Which isn't to say that you can't hold these exercises in a spiritual way, focusing on divine power. Calling something spiritual cuts through all religions and religious belief systems. We find the spiritual in the shadow of the religious, hopefully somehow connected to it.
Christianity is an especially unspiritual religion, prone to religious exercise more than most. It's probably because the Apostle Paul hijacked the faith on the road to Damascus and opened the doors for the Gentiles. We Gentiles really screwed up Christianity. In came Greek thinking and Roman pragmatism and out went all contact with the Old Testament. All that by the end of the First Century. Messianic Jews were in abundance for fifty years, with their emphasis on action, immediate thinking, and a strong sense of how God had worked in the past.
But then, as Pope Benedict the umteenth noted recently, Western Civilization saw a fundamental world changing union -the marriage of Greek philosophy and Christianity. How can that marriage be good for Spirituality? You can't get transcendent with Plato or meditate on the words of Aristotle. The purity of Christianity spirituality was soiled by Greek thinking: by hyper rationalism, passivity, a need for balanced thinking and the impossibility of putting together the dynamic tension of Jesus and the New Testament. The miracles that are at the heart of the New Testament are disparaged by Greek thinking. It took a Danish theologian to begin the freeing of Christianity from Greek thinking, and existentialism has broken down much of our need to operate in strict philosophical and intellectual confines.
Unfortunately, the tipping point of Christianity is towards religion. If you want to be a spiritual Christian in the West, with an intimate, ever present relationship with a personal, living God, you have to work at it. An extraordinary Church can help; much time in prayer, meditation and spiritual writings is essential; a small group of like minded people makes a different.
But, in the end, most Western Christians end up religious, dulled by the rhythm of life. It's just what happens.
It's what I struggle with each day.
Saturday, July 19, 2008
drown the fish
I remember when I first considered putting a Christian symbol of my car, announcing to the world that I had come to believe that Jesus was the way, truth and life. I had never been a "bumper sticker" guy, and my only rationale to consider attaching a fish insignia was to give testimony in godless Connecticut that at least one born-again Christian lived there. Plus it was unique, looked sharp and the kids I was working with thought it was cool.

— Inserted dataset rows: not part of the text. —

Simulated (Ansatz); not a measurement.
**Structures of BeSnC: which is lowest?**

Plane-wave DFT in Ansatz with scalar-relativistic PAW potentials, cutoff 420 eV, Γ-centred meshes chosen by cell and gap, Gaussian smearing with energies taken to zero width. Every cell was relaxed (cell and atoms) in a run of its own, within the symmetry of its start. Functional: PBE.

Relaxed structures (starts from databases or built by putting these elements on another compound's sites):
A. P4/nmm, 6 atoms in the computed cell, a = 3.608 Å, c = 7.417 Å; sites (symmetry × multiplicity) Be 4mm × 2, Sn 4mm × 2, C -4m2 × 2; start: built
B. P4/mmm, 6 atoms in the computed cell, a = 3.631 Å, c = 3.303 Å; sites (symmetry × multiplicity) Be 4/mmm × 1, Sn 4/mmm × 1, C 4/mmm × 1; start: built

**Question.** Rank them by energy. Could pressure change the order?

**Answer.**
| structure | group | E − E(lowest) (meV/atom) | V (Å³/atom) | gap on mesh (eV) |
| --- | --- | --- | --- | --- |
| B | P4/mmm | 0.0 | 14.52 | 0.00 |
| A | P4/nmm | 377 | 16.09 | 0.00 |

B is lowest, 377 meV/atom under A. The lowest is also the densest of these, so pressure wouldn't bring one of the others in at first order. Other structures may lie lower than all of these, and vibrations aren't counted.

But I never put it on. I think it was during one of my "bat out of hell" rides to the Church where I was working in Stamford, CT that I realized that I either had to change my driving or be an unidentified Christian behind the wheel of a car careening wildly around town "doing God's business." I opted for careening.
I visited the Mecca of "christianized" bric-brac a couple years later, at Maranatha Village in Costa Mesa, California. Southern California was "ground zero" for the "Jesus Movement," and there were artisans who came out of the movement who wanted to incorporate their gifts with a heartfelt affection for God.
But really, most of the stuff at Maranatha Village was junk in Jesus's name. It was more about profiting from people's need for items that identified and clarified their conversion than about who and what God was. Unfortunately, fish and cute sayings and doves and even crosses are more often props to encourage faith than statements regarding its presence.
One of the unfortunate things I've learned in 38 years is that Christianity in the Western World is a surface experience producing surface results. The fish symbol, so casually displayed on every sort of household item, is an ancient Christian greeting: one person would casually draw an oblong circle in the sand; another would fill in a mirror image, creating the sign of a fish. This let each person know they had found a brother. These people were on the run, hiding out, persecuted, mocked, killed. Finding a brother was no small thing.
With that understanding of what the image of the fish has meant to historic Christianity, we might start housecleaning inappropriate uses of it by dismantling "Christian" Yellow Pages. The idea that I should do business with people on the basis of having a fish in their ad is laughable. I don't want a plumber with a fish image in his ad, that's for certain. I won't be looking for a fish in the list of brain surgeons I might need to use. In fact, if someone is selling their services on the basis of their Christianity, they are selling the wrong thing. I'm looking for a contractor. I want the best in town. If he arrives with a fish on his truck, maybe we'll have additional things to talk about, but I'll choose him on the basis of how good he is.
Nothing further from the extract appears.